Question

Write the number of all possible matrices of order $2\times 2$ with each entry $1,2$ or $3?$

Answer 1

Hint: We know that a matrix is an ordered rectangular array of numbers or functions. We also know that a $2\times 2$ matrix is a square matrix containing $4$ elements. We will find the number of ways we can accommodate any of the given entries in a $2\times 2$ matrix when repetition is allowed.

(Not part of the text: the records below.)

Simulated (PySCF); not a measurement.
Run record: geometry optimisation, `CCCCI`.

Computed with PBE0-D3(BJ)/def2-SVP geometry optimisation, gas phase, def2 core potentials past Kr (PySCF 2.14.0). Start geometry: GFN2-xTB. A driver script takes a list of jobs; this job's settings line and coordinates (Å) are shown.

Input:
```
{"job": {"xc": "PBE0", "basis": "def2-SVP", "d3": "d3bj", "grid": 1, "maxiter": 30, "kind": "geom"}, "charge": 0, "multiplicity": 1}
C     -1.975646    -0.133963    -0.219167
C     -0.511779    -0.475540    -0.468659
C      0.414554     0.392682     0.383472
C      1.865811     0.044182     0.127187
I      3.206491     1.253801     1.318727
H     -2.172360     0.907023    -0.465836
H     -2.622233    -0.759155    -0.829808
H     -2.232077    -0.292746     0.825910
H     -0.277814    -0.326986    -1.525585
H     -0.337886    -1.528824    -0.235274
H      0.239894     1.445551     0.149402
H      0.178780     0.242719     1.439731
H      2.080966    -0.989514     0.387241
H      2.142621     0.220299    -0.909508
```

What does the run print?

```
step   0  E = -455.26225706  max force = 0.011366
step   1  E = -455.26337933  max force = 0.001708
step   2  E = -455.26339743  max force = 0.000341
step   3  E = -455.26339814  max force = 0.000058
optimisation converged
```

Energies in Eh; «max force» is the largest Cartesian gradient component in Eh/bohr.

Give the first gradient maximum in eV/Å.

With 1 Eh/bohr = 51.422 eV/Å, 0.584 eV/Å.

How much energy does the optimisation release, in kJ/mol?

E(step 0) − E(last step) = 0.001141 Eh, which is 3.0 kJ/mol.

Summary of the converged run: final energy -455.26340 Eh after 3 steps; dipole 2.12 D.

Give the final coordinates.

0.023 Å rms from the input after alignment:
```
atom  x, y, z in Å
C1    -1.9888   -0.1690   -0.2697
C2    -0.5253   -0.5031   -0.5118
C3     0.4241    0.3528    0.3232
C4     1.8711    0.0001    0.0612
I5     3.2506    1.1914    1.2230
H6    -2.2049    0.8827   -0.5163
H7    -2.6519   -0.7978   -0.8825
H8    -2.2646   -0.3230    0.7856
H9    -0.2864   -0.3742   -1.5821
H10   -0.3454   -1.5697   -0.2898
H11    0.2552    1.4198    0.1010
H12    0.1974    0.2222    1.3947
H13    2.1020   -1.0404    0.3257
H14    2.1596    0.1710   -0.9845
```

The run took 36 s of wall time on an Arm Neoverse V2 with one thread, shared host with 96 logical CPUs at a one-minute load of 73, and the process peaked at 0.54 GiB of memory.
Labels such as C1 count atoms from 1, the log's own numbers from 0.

Complete step by step solution:
We are asked to find the number of all possible matrices of order $2\times 2$ with each entry $1,2$ or $3.$
We know that a square matrix of order $2\times 2$ contains $2$ columns and $2$ rows. And thus, it contains $4$ elements.
It is given that the entries are $1,2$ or $3$ with repetition allowed.
We can construct $2\times 2$ matrices with all $4$ elements are the same, $3$ of the elements are the same, $2$ of the elements are the same and all are distinct.
Since, repetition is allowed, we can accommodate any one of the three entries in each of the four positions in the matrix.
Let us consider the first position, that is ${{a}_{11}}.$ As we know, this place can be occupied by any of the three entries. So, we have $3$ choices.
Similarly, in the position ${{a}_{12}},$ we can accommodate any of the three entries. So, we have $3$ choices.
In the third position ${{a}_{21}}$ also, we can accommodate any $3$ of the given entries. This implies that we have $3$ choices again.
So, in the last position ${{a}_{22}},$ we still have $3$ choices because repetition of the entries is allowed.
Thus, we can multiply the number of choices to get the number of $2\times 2$ matrices that can be made using the given entries.

Hence, we can make $3\times 3\times 3\times 3={{3}^{4}}=81$ matrices of order $2\times 2$ with each entry $1,2$ or $3.$

Note: Let us note that the question is about the arrangement of the entries when repetition is allowed. We should remember that we have all the choices for each of the positions we have when repetition is allowed.